We mean the one Councilor Ragde Ibuyan wants lawmakers to approve once the proposed measure gets the endorsement of the committee on government enterprise and privatization, chaired by Ibuyan himself.
The measure that Ibuyan wants deliberated by the Council plenary aims to give a 30% discount on the leasing costs of memorial lots and compartment niches for senior citizens and persons with disabilities who will be buried in public cemeteries.
But are there still spaces left in public cemeteries that families of senior citizens and PWDs can lease for the purpose of burying their deceased?
Compartment niches, yes, there may still be many. But from what we learned through friends who have relatives who died and were buried in public cemeteries, almost all of the city’s entombing places are already overcrowded.
Two of such public cemeteries that are now in that particular situation are the Calinan and Mintal cemeteries. In fact, we have seen one niche, and some two niches are already added on top of the first niche on the ground.
In one burial of a close friend in the Mintal cemetery, where the niche of the dead we were burying was in the inner part, the men carrying the coffin had to walk on top of existing niches just to reach the location of our dead friend.

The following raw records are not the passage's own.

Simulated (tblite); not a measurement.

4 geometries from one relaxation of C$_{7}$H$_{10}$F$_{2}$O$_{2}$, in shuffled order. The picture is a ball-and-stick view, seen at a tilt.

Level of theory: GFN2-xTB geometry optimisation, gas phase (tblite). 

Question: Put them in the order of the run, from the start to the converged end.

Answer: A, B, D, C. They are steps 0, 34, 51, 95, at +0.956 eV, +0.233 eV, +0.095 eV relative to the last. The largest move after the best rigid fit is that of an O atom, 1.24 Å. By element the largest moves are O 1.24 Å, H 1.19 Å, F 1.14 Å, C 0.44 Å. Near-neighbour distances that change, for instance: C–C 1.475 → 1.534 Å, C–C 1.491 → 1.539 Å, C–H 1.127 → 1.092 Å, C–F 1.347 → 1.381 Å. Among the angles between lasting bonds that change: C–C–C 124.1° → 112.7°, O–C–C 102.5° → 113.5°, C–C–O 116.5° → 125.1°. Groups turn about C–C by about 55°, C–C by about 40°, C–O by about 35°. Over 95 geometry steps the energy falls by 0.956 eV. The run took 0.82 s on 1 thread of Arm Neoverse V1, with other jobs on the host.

When we had the opportunity to talk with the man in charge of the cemetery, he told us that there is no more vacant space on the ground. Thus, the need to build new niches on top of existing ones that are close relatives or family members of the dead who will be entombed.
Given this condition on most, if not all, public cemeteries in Davao City, will the proposed Ibuyan measure benefit the maximum the immediate family members of dead senior citizens or PWDs?
Our personal take on this planned measure is that it should be temporarily set aside. In its stead, Ibuyan may introduce a proposed ordinance that will authorize the re-arrangement of existing over-crowded cemeteries, and construct multi-level compartment niches that will also serve as a perimeter fence of the entire cemetery compound.
Or better still, for the Council to authorize the city to designate vacant government-owned land to be converted into public cemeteries. And if there is none, the Council can authorize the city mayor to acquire private properties for conversion into a new and well-planned public burial place.
Once done, then perhaps that would be the most logical time to introduce the planned 30 percent discount on the cost of lease of burial lot and compartment niches for the city’s dead senior citizens and persons with disabilities.
But our congratulations are still in order to Councilor Ibuyan for such a relevant plan. Yes, one right plan at a not-so-appropriate time.